Agriculture remains a mainstay of the economy, accounting for more than one-third of GDP and about 55% of formal employment. Cash crops consist primarily of cocoa and cocoa products, which typically provide about one-third of export revenue, timber products, coconuts and other palm products, shea nuts, and coffee. Ghana also has established a successful program of nontraditional agricultural products for export including pineapples, cashews, and peppers. Cassava, yams, plantains, corn, rice, peanuts, millet, and sorghum are the basic foodstuffs. Fish, poultry, and meat also are important dietary staples.

Ghana's industrial base is relatively advanced compared to many other African countries. Industries include textiles, apparel, steel (using scrap), tires, oil refining, flour milling, beverages, tobacco, simple consumer goods, and car, truck, and bus assembly. Industry, including mining, manufacturing, construction and electricity, accounts for about 30% of GDP.

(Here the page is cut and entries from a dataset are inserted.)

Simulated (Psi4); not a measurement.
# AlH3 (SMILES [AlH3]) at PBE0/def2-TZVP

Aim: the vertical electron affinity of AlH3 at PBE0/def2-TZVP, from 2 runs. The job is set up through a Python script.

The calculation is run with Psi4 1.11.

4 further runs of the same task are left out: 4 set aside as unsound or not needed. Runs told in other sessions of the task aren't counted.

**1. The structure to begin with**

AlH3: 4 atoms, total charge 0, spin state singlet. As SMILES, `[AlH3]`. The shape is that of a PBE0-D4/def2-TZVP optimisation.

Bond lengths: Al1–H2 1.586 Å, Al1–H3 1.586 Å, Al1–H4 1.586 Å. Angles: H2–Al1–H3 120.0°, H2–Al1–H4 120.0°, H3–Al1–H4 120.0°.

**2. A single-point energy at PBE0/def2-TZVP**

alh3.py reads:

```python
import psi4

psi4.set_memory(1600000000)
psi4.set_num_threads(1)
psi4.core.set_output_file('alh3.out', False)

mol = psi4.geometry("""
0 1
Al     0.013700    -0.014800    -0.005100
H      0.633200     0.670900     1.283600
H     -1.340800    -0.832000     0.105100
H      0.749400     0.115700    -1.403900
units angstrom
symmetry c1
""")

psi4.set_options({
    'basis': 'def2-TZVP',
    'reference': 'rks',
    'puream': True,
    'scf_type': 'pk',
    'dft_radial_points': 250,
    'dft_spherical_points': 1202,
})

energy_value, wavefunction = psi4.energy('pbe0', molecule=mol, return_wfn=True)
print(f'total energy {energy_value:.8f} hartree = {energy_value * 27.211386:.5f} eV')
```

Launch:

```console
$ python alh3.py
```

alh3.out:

Gold shares the top export revenue spot with cocoa, each bringing in about $1 billion in 2006. Tourism has become one of Ghana's largest foreign income earners (ranking third in 2005 at $836 million), and the Ghanaian Government has placed strong emphasis on further development of the sector. The country's largest source of foreign exchange is remittances from abroad, which totaled about $4 billion in 2006.

Ghana's post-independence economic story has been a difficult one, but over the last 20 years, stability and growth have increasingly taken hold. Real GDP growth has averaged 4% since the mid-1980s and was about 5% over the past decade. Inflation and interest rates spiked in 2008 due to twin external shocks of food and fuel price increases. Ghana's poverty rate has also come down markedly, from 52% in 1992 to 28.5% in 2006. Ghana is on track to meet the Millennium Development goal of halving extreme poverty by 2015.